Genius like Newton’s and Hoyle’s comes at very high price. The latter failed to get a Nobel because of his failure to think scientifically after his peerless realisation of stellar nucleosynthesis. He will always be one of the giants of the golden age of science fiction.
Neither God nor chance tune nature.
Goodness! Daniel is an awesome book…I really enjoyed it and getting into all the controversies (about three disputes per verse in at least the first six chapters) and reading Neo-Babylonian history (elsewhere) to better understand the life and times…How on earth can you ask “what’s messianic about it?” when it is often mentioned as one of the reasons why Judaism (around the turn of the BC/CE time period) was toying with the notion of a binary-but-One deity (precursor to the Trinity) and that Judaism around that era was expecting (based on Daniel) that a Jewish man would soon come who would be both Messiah and God.
Now if you dispute THAT, what can I say Klax???..it’s known!!
–excerpt from the Guardian…Oct 2010…“Apart from his earlier work, his arrogant, misplaced assumption of his own genius together with his blunt northern stubbornness, of which he was so proud, caused him to be wrong so often on high-profile issues that people have forgotten when he was right,” says Sir Harry. “The Nobel committees go to inordinate lengths to do the best they can and in this case I think they thought Hoyle was so arrogant and dismissive of others that he would use the prestige of the Nobel prize to foist his other truly ridiculous ideas on the lay public. The whole scientific community felt that.”
In short, science matters more than the individual. Hence the sacrifice of Fred Hoyle.
Messianic Second Temple Judaism predates the fraudulent Book of Daniel by over three hundred years. Again what is Messianic about The Book of Daniel? That’s an open question. And where in Jewish messianism is the belief that Messiah would be God? Again, an open question.
Hoyle sacrificed himself for no rational reason whatsoever. Losing the plot often goes with genius.
not an open question, Klax…really not…as for Hoyle, “losing the plot” is neither here nor there…he is cited as an example of an atheistic person who had a moment when his atheism was challenged by some of the details of the development of the existence we see around us. .and even stuff we cannot easily see (like carbon atoms, etc) …that was my original assertion. There are stated positions (such as Hoyle’s atheism) and then there are moments when the data (small details or laws of probability, etc) challenged that professed atheistic certainty with a “hmmm, rum thing! could actually have happened once” – like the long-ago Oxford don in Lewis’s musings. This “means,” if nothing else, that the laws of probability wobbled on that (and likely other) points. HOW did this happen just by chance in a universe less than 14 billion years old?

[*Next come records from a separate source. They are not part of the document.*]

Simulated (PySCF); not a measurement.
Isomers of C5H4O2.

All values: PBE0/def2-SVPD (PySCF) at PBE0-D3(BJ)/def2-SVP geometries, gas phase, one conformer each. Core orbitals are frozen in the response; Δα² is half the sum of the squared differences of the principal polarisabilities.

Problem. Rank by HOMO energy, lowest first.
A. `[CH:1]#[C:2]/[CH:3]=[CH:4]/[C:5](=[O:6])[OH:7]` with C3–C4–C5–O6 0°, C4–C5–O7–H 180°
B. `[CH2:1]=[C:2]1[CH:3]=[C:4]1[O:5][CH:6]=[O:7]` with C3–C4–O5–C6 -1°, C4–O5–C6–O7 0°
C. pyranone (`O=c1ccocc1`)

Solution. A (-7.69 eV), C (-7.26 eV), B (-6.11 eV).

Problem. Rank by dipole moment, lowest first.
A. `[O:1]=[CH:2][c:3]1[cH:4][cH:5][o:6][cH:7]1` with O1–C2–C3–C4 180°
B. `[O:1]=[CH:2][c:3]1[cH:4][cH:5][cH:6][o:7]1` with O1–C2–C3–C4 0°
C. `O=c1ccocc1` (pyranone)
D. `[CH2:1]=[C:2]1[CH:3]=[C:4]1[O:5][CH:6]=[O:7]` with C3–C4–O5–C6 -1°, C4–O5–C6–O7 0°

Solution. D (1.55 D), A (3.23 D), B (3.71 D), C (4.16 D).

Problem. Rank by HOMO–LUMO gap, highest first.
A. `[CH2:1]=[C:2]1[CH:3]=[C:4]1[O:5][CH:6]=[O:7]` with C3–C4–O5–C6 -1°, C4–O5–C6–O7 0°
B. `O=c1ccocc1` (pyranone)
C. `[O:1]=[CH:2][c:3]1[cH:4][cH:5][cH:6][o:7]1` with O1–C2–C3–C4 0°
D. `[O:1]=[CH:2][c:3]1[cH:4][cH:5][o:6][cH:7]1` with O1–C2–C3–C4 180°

well…and what then? some people are challenged enough that they change their minds about a purposeless, just-by-chance Universe. (like Flew for example…and Lewis…and Collins…and more). Others don’t…that is not the issue here though. The reality is that there is a cleverness at the heart of it all.,…and it is really difficult for someone to refuse it without some level of determination.
But every so often reality trips up that determination and they say “rum thing!” or other phrases…before they decide to suppress the reality of that chink and go on their way again.
And as for the other matter, which has just arisen, there are Jewish writers also who discuss the expectations of a Messiah who would be Jewish and also God…and the book of Daniel was part of the mix in all that…I am not going to get into more than one issue with you here…esp on a site designed to discuss Evolutionary Creationism and Materialistic Evolution…“Somehow the universe knew we were coming…” another quote which you will argue with, I am sure. I thought Christy had a pretty nice definition of EC in her posting about 8 days ago. I appreciated reading that. Have a good one…
Which Jewish writers?
The fallacy of incredulity is no excuse for saying God did it and otherwise giving up being scientific. Philosopher Flew’s ‘conversion’ to deism at 81 was due to his encountering ID at that vulnerable age and his not being a scientist.
What has the universe being 13.8 gy old got to do with anything? How did WHAT happen just by sharpshooter chance in it?
God did it isn’t a fitting conclusion for the incredulity one feels, I agree. But there is every reason to give up “being scientific”. Science is a fruitful activity but not a fitting way to be. Being should come first. One shouldn’t sacrifice that on the alter of science. It accomplishes nothing and costs you way too much. To practice science requires a narrowing of focus but if you accept a narrowing of being you’ve overpaid.